Debate on 2020 budget amendment suspended | THE DAILY HERALD

PHILIPSBURG–Chairperson of Parliament Rolando Brison on Wednesday suspended the meeting of the Central Committee of Parliament to debate the amendment to the 2020 budget pending the outcome of a decision from the Constitutional Court on the request of the Ombudsman to quash all or part of the three national ordinances on employment benefits cuts.

  Finance Minister Ardwell Irion was to have presented the national ordinance amending the 2020 budget, including the amendment of the pension regulation for political authorities in the meeting.

  The suspension was based on the grounds that the outcome of the decision of the Constitutional Court can have bearing on the amended budget. The suspension was supported by several factions in Parliament, including United St. Maarten Party (US Party), United Democrats (UD) and National Alliance (NA).

  Ombudsman Gwendolien Mossel, after careful consideration, submitted to the Constitutional Court for review the three ordinances in connection with cuts to the employment benefits of (semi) public sector workers. Although the specific arguments for the challenging of the individual national ordinances differ slightly, the grounds are incompatibility with Article 15 of the Constitution (undisturbed enjoyment of property) and incompatibility with Article 16 of the Constitution (equality principle).

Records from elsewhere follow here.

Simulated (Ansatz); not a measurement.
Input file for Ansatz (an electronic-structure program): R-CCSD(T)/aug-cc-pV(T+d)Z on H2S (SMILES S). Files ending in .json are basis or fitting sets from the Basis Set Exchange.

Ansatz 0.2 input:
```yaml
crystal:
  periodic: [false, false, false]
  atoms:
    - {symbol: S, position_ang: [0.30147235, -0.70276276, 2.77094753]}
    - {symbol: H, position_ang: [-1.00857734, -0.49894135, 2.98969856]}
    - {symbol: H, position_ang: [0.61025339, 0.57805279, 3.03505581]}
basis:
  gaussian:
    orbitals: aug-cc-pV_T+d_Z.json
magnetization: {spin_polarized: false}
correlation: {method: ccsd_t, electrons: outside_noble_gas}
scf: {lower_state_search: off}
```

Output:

  Parliament was notified about the Ombudsman’s decision at 6:00pm Monday and as Tuesday was a holiday, the notification was booked in on Wednesday.

  US Party MP Claudius “Toontje” Buncamper said he did not believe that the debate on the amendment should continue, because MPs would not be able to approve it. Buncamper said he did not believe that the law allowed for an approval and three or four months later “say it’s not good.” The MP contended that such a situation can create a “rigmarole” situation.

  UD MP Sarah Wescot-Williams said it is not wise to continue discussing the draft amendment budget for 2020, as it was “already very ticklish” considering that the laws that were passed were retroactive for most of the articles. She said also that some institutions might have already implemented measures based on the laws that the Ombudsman has now submitted to the Constitutional Court for review.

  NA MP William Marlin said the Ombudsman has done what she feels is right by submitting the laws for review. He wanted to know how it would resonate in “the corridors of The Hague” and how the discussions would continue if the constitutional court said the laws were incorrect.

  “Our faction supports postponing the debate because at this point it makes technically very little sense and we would just be adding more insult to injury by continuing in a direction that we should have not have been in, but it has to be placed in the context of where we were then. We could not gamble with the survivability of the people. The Ombudsman has put it to the test,” Marlin said.